On the opening day of the California Legislature, California Democrats set aside reason and embraced hysteria by passing House Resolution 4, a belligerent proclamation that seemingly supports California’s immigrant population, but in reality cynically stokes immigrant anxieties for Democratic political gain.
Designed to re-establish California’s stance on immigration reform under the new Trump Administration, HR 4 could have been a sensible, inclusive bipartisan document on the positive contribution of legal immigrants to the world’s sixth-largest economy.
Unfortunately, midway through the resolution, HR 4 devolves into full-throated advocacy of illegal immigration and a thinly-veiled attack on President-elect Donald Trump as being “divisive,” “misinformed,” and engaged in the “politics of hatred and exclusion.”
By engaging in blatant demagoguery and ignoring the genuine difference between immigrating to America legally and entering our country in violation of the law, HR 4 perpetuates an oft-repeated false narrative that is designed to incite fear and distract Californians from the glaring failures of the Democrats in Sacramento to fix the state’s very real immigration and crime issues, not to mention our highest-in-the-nation taxes and poverty rate.
Beyond dispute by either political party is that ours is a nation of immigrants. Immigrants built America. Their energy and inventiveness — the patriotism with which generations of immigrants have embraced the United States — are contributions beyond measure. They have fought and died for American liberties and our way of life. Legal immigrants are the fresh blood that keeps America young and renewed.
Successive waves of millions have come to our country over the course of two-and-a-half centuries. And it’s worth remembering that they came here seeking to live freely in a nation of laws, unbothered by arbitrary governments that limited their freedom and opportunity; unbothered by governments that sought to distract from failed policies by intimidation and fear.

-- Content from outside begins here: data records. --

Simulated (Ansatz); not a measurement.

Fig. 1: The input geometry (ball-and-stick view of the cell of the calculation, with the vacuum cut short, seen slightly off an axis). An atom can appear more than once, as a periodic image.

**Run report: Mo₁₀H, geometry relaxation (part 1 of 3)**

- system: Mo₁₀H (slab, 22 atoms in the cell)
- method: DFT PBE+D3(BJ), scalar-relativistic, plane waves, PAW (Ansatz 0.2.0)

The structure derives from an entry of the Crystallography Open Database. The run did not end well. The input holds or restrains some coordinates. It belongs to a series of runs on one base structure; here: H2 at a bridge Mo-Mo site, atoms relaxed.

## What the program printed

One cannot help but think that the politicized spirit of HR 4 has much in common with the nature of the regimes from which so many immigrants to America have fled.
If California truly wants to demonstrate its care and concern for the many residents of this state who are immigrants, I suggest we spend our time enacting reforms that will spur job creation, economic opportunity and upward mobility; enacting reforms to give poor families – many of whom are immigrants – the opportunity to send their children to the school of their choice; passing reforms that reduce income inequality by reducing taxes; and expanding opportunities for working people to earn more. I suggest we take meaningful action to offer Californians – immigrant or not — hope and opportunity, rather than further dividing the state with scare tactics and manipulative rhetoric.
America spoke last month with a loud and undeniable voice that took all the experts by surprise. We are tired of being ignored. Ordinary, hard-working Americans stood up because we are tired of “business as usual,” tired of being buried under the political agendas of the establishment, and tired of being silenced by bullying progressives.
The Democrats behind HR 4 believe they are making California a center of national resistance to an imaginary tide of bigotry. They are deluding themselves. What they are doing is isolating California from an America that has woken up and is pushing back against smothering political correctness. HR4 supporters are attempting to build their own wall around California – a wall built on a foundation of fear, cemented with political correctness and guarded by intolerance.
Californians should have none of it, and should reject the hysteria. Instead, we should fight to tear down the Democrats’ wall of divisiveness and ignorance, and fight to enact real economic reforms to lower our taxes, end our state’s crushing poverty rate, and get on with the business of making California great again. For all Californians.